Except, that's not exactly true. Lynyrd Skynyrd remained a vital part of the cultural landscape for the next 40 years, which is the reason why their retirement from the road is garnering attention. The Rock & Roll Hall of Fame inducted the band in 2006; Skynyrd's songs remain a staple of classic-rock radio; calling for "Free Bird" during a concert is still a rite of passage; 1973's Pronounced Leh'nerd Skin-Nerd and 1974's Second Helping (and sometimes 1977's Street Survivors) regularly appear on lists of the greatest records ever recorded; and "Sweet Home Alabama" is often called the National Anthem of the South, a cry of Southern pride no longer tied to the titular state – which, not incidentally, was not the homestate of Lynyrd Skynyrd, who by and large hailed from Jacksonville, Florida. More importantly, at least in terms of their ongoing cultural presence, Skynyrd resurfaced a decade later with a lineup consisting of all of the surviving members – Gary Rossington, Leon Wilkeson, Billy Powell and Artimus Pyle, every one of who made it through the crash, alongside Ed King, who split in 1975 – plus Van Zant's younger brother Johnny, who stepped into his sibling's shoes as Skynyrd's singer. While they'd shed members over the years, either due to disagreement or death, this reconstituted group kept the flame burning another 30 years, more than tripling the lifespan of the original band.
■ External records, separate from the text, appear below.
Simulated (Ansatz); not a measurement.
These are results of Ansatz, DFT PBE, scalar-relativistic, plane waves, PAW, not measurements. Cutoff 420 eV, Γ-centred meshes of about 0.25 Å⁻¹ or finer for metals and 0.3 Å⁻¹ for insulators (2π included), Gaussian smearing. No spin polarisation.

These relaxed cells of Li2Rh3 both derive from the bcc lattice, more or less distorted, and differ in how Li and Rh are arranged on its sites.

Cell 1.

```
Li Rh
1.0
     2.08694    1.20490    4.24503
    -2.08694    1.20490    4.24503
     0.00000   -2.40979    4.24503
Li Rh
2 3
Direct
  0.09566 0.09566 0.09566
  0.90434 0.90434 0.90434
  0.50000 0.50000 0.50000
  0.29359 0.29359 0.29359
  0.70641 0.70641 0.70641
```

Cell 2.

Inevitably, as this latter-day Lynyrd Skynyrd – which would eventually incorporate former Blackfoot leader Rickey Medlocke as its lead guitarist in 1996 – continued to tour and release the occasional new record, they complicated a legacy that was never quite as simple as recycled histories made it seem. From the outset, Skynyrd danced on the edge of controversy, performing in front of the Confederate flag and alluding to George Wallace, the segregationist governor of Alabama, in song. These incidents were later explained away by the band: MCA pushed the group to adopt the Stars and Bars, assuming it'd accentuate their Southerness and rebellion, while the "Sweet Home Alabama" lyric "In Birmingham they love the governor" was said to be undercut by the backing vocals chanting "boo boo boo" afterward. Such after-the-fact justifications paint Lynyrd Skynyrd in the best possible light, suggesting that any ugliness was not the fault of the band: either they had good intentions or were just playing the industry's game.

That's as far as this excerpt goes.